An unexpected treat! A surprise delight! Sharlto Copley pops up in Boy Kills World mere weeks after appearing in Monkey Man. We Copley-heads are really dining out! 

 

Boy Kills World is a bonkers action/thriller/comedy/satire that stars Bill Skarsgård as the titular “boy”, a nameless assassin who has spent his life training for the moment he can finally kill the evil dystopian overlord, Hilda Van Der Koy (Famke Janssen). The boy is deaf and mute after a cruel childhood attack, he can no longer remember what his internal monologue sounded like, so he imagines his inner voice as that belonging to a video game he played as a kid. H. Jon Benjamin provides the boy’s voice, continuing the Archer tradition of H. Jon Benjamin voicing a super handsome character on screen.

 

Boy Kills World is basically the Wet Hot American Summer of revenge flicks, and I don’t say that just because H. Jon Benjamin provides voice over. Like Wet Hot, Boy Kills World has an intimate understanding of genre and satire, and with a completely straight face presents a farcical deconstruction of its target genre, in this case, revenge thrillers. The film, directed by Moritz Mohr and written by Tyler Burton Smith and Arend Remmers (based on a short film by Remmers and Mohr), launches directly into the, er, action, as we meet the boy training with the shaman (Yayan Ruhian), buried alive and eating bugs as a child (twins Nicholas and Cameron Crovetti play the young boy).

 

In flashbacks, we learn the boy’s origin story, how his mother was killed in “The Culling”, an annual tradition meant to rid their nameless city of dissidents who rebel against Hilda Van Der Koy’s fascistic leadership. His little sister, Mina (Quinn Copeland), is also killed, though she appears to the boy as a hallucination. One day while in town, Hilda’s loser children arrive to round up victims for The Culling, which ends in a massacre that spurs the boy into action, going on a one-man mission to finally kill Hilda. He is ultimately joined by Basho (Andrew Koji) and Bennie (Isaiah Mustafa), all that’s left of a rebellion effort.

 

As he cannot hear, the boy relies upon reading lips, but he cannot read Bennie’s lips, and in one of the film’s best gags, he hears utter nonsense whenever Bennie talks. It’s a device used just enough to remain funny whenever it occurs. There are a lot of gags in Boy Kills World, ranging from graphic gross out gags to solid physical humor in the tradition of Harol Lloyd and Buster Keaton. It’s a little bit like if the John Wick movies were more humorous. There are some darker emotional beats later in the film, but Boy Kills World works best when it’s combining satire and stunts. 
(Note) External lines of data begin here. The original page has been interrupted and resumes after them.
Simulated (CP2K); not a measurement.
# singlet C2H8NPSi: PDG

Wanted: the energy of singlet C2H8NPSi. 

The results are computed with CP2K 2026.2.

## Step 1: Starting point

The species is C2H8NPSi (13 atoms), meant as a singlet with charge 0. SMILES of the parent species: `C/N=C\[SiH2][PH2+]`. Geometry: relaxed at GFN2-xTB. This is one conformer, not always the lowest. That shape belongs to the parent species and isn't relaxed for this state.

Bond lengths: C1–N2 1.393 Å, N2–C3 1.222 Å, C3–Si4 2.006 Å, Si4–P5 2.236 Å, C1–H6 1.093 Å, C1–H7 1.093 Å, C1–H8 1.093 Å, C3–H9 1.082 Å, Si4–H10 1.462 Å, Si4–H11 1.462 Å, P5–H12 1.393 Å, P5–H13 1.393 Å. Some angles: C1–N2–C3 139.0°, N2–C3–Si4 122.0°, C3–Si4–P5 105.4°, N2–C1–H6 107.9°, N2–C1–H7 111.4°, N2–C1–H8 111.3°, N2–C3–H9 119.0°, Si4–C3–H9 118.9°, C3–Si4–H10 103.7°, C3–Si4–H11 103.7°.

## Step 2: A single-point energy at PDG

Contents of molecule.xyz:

Skarsgård effectively sells the boy’s physicality, the film has excellent action sequences designed by stunt coordinator Grant Hulley that incorporate everything from gymnastics to cheese graters. There’s a swirly-whirly drone sequence that goes on a little too long, but stylistically, Boy Kills World is like a pop-art spin on the bone-crunching action that has been popularized over the last fifteen years. Another standout is Jessica Rothe (who should be a WAY bigger deal by now), who sports a Daft Punk helmet and rockin’ abs as June27, Hilda’s top enforcer. Rothe and her stunt double (Jacqueline Lee Geurts) are helmeted much of the time, but when she needs to, Rothe takes off the helmet and matches Skarsgård for intensity.

 

The film also stars Brett Gelman as Hilda’s adult failson and Michelle Dockery chewing the hell out of the scenery as Hilda’s super-fascist daughter. Everyone is having a blast and even when the film takes a turn for the darker, Boy Kills World never loses its sense of knuckle-bashing verve. It doesn’t quite stick the landing—the satire is sacrificed for that darker emotional turn—but Boy Kills World is a mostly good film that features great action and unhinged performances. As a sendup of revenge thrillers and the stoic hero so often at the center of them, it’s surprisingly sly. Plus! Sharlto Copley!

Boy Kills World is now playing exclusively in theaters.